As security threats become more and more prevalent, building software with security top of mind is essential. Security has become an increasing concern for container workloads specifically and, commensurately, for container base-image choice. Many conversations around choosing a secure base image focus on CVE counts, but security involves a lot more than that. 

One organization that has been leading the way in secure software development is the Debian Project. In this post, I will outline how and why Debian operates as a secure basis for development.

For more than 30 years, Debian’s diverse group of volunteers has provided a free, open, stable, and secure GNU/Linux distribution. Debian’s emphasis on engineering excellence and clean design, as well as its wide variety of packages and supported architectures, have made it not only a widely used distribution in its own right but also a meta-distribution. Many other Linux distributions, such as Ubuntu, Linux Mint, and Kali Linux, are built on top of Debian, as are many Docker Official Images (DOI). In fact, more than 1,000 Docker Official Images variants use the debian DOI or the Debian-derived ubuntu DOI as their base image. 

Why Debian?

As a bit of a disclaimer, I have been using Debian GNU/Linux for a long time. I remember installing Debian from floppy disks in the 1990s on a PC that I cobbled together, and later reinstalling so I could test prerelease versions of the netinst network installer. Installing over the network took a while using a 56-kbps modem. At those network speeds, you had to be very particular about which packages you chose in dselect. 

Having used a few other distributions before trying Debian, I still remember being amazed by how well-organized and architected the system was. No dangling or broken dependencies. No download failures. No incompatible shared libraries. No package conflicts, but rather a thoughtful handling of packages providing similar functionality. 

Much has changed over the years, no more floppies, dselect has been retired, my network connection speed has increased by a few orders of magnitude, and now I “install” Debian via docker pull debian. What has not changed is the feeling of amazement I have toward Debian and its community.

Open source software and security

Despite the achievements of the Debian project and the many other projects it has spawned, it is not without detractors. Like many other open source projects, Debian has received its share of criticsm in the past few years by opportunists lamenting the state of open source security. Writing about the software supply chain while bemoaning high-profile CVEs and pointing to malware that has been uploaded to an open source package ecosystem, such as PyPI or NPM, has become all too common. 

The pernicious assumption in such articles is that open source software is the problem. We know this is not the case. We’ve been through this before. Back when I was installing Debian over a 56-kbps modem, all sorts of fear, uncertainty, and doubt (FUD) was being spread by various proprietary software vendors. We learned then that open source is not a security problem — it is a security solution. 

Being open source does not automatically convey an improved security status compared to closed-source software, but it does provide significant advantages. In his Secure Programming HOWTO, David Wheeler provides a balanced summary of the relationship between open source software and security. A purported advantage conveyed by closed-source software is the nondisclosure of its source code, but we know that security through obscurity is no security at all. 

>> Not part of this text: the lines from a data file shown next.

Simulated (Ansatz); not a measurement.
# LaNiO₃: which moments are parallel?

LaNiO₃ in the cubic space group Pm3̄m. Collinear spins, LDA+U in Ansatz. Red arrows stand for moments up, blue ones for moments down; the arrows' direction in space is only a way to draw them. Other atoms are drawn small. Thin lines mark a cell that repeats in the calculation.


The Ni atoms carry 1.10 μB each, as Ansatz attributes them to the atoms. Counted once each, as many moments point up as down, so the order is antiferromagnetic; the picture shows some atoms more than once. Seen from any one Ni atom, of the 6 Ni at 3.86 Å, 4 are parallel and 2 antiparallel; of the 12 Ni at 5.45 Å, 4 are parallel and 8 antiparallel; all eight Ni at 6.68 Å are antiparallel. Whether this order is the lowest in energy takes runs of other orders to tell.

The transparency of open source software and open ecosystems allows us to better know our security posture. Openness allows for the rapid identification and remediation of vulnerabilities. Openness enables the vast majority of the security and supply chain tooling that developers regularly use. How many closed-source tools regularly publish CVEs? With proprietary software, you often only find out about a vulnerability after it is too late.

Debian’s rapid response strategy

Debian has been criticized for moving too slowly on the security front. But this narrative, like the open vs. closed-source narrative, captures neither the nuance nor reality. Although several distributions wait to publish CVEs until a fixed version is available, Debian opts for complete transparency and urgency when communicating security information to its users.

Furthermore, Debian maintainers are not a mindless fleet of automatons hastily applying patches and releasing new package versions. As a rule, Debian maintainers are experts among experts, deeply steeped in software and delivery engineering, open source culture, and the software they package.

zlib vulnerability example

A recent zlib vulnerability, CVE-2023-45853, provides an insightful example of the Debian project’s diligent, thorough approach to security. Several distributions grabbed a patch for the vulnerability, applied it, rebuilt, packaged, and released a new zlib package. The Debian security community took a closer look.

As mentioned in the CVE summary, the vulnerability was in minizip, which is a utility under the contrib directory of the zlib source code. No minizip source files are compiled into the zlib library, libz. As such, this vulnerability did not actually affect any zlib packages.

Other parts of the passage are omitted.